Data compression in SQL Server 2008

Data compression – SQL Server 2008

I found the Data compression feature in SQL Server 2008 is very handy. This definitely helps in optimizing query performance in terms of I/O cost and additionally it helps in saving storage space.

There are two types of compression in SQL Server 2008

Row Level Compression

When we enable the Row level compression, the data stored in the fixed length data type will be stored in variable length format.

Before I show you the example, it is worth explaining the difference between CHAR and VARCHAR data type

“CHAR is a fixed-length data type; the storage size of the char value is equal to the maximum size for this column. Whereas VARCHAR is a variable-length data type, the storage size of the VARCHAR value is the actual length of the data entered, not the maximum size for this column.”

Okay, now let’s look at the example,

Let’s assume, we have a table with CHAR (15) column. It is not always true that you will store the data in this column which has 15 characters in length; it may vary, but still depends on your application. For example if you are storing “SQL Server 2008” and “SQL” in the CHAR(15) column each value will take 15 characters space to store the data irrespective of the actual number of characters. When the same value stored in variable length column then the storage space will depend on the length of the character stored.

You may ask yourself, why I need a feature “Row level Compression” if I change the CHAR data type to VARCHAR of my table? Yes, absolutely no sense of having such a feature but it is applicable for any fixed length data type and more importantly another advantage of this feature is, it doesn’t take space to store zero and NULL values.

Page Level Compression

Page level compression is very useful functionally which I was expecting for a long time. I was working in analytical processing application, which uses SQL Server 2000,and of course SQL Server 2000 doesn’t have such compression feature. However I have managed to reduce or compress the data size by doing some workaround. I can explain in detail in another post.

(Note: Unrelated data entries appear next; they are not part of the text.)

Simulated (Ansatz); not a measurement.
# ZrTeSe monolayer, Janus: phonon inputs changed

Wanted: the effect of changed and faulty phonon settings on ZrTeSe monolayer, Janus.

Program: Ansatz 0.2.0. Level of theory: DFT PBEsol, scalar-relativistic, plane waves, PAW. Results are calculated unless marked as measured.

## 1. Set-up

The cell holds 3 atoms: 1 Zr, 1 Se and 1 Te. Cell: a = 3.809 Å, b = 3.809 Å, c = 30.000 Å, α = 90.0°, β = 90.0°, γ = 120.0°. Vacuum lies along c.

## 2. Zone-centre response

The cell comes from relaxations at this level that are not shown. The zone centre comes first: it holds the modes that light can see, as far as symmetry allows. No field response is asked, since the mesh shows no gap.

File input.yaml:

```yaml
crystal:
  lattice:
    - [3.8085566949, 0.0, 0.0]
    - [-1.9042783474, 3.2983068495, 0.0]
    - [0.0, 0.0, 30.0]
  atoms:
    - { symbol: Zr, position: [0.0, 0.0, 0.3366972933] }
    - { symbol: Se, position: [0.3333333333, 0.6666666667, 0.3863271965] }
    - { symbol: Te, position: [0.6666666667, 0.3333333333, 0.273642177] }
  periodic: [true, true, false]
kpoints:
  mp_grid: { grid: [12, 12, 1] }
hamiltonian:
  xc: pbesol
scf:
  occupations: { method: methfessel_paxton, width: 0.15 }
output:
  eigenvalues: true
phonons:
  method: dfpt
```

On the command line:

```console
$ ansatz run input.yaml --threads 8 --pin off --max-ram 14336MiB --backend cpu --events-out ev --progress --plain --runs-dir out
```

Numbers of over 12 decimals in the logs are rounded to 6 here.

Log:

Let’s see how we can get benefit by using the Page level compression; Page level compression is nothing but removing the duplicate values within the page (i.e.) irrespective of rows and columns.

For example, when you insert value “SQL Server 2000”, “SQL Server 2008” into a table the SQL Server storage engine will store “SQL Server 200” only once in a page and it will refer this value for all other occurrences.

It is advisable to estimate the benefit before you implement the compression, you can make use of the system stored procedure sp_estimate_data_compression_savings or data compression wizard to estimate how much space you will save by implementing.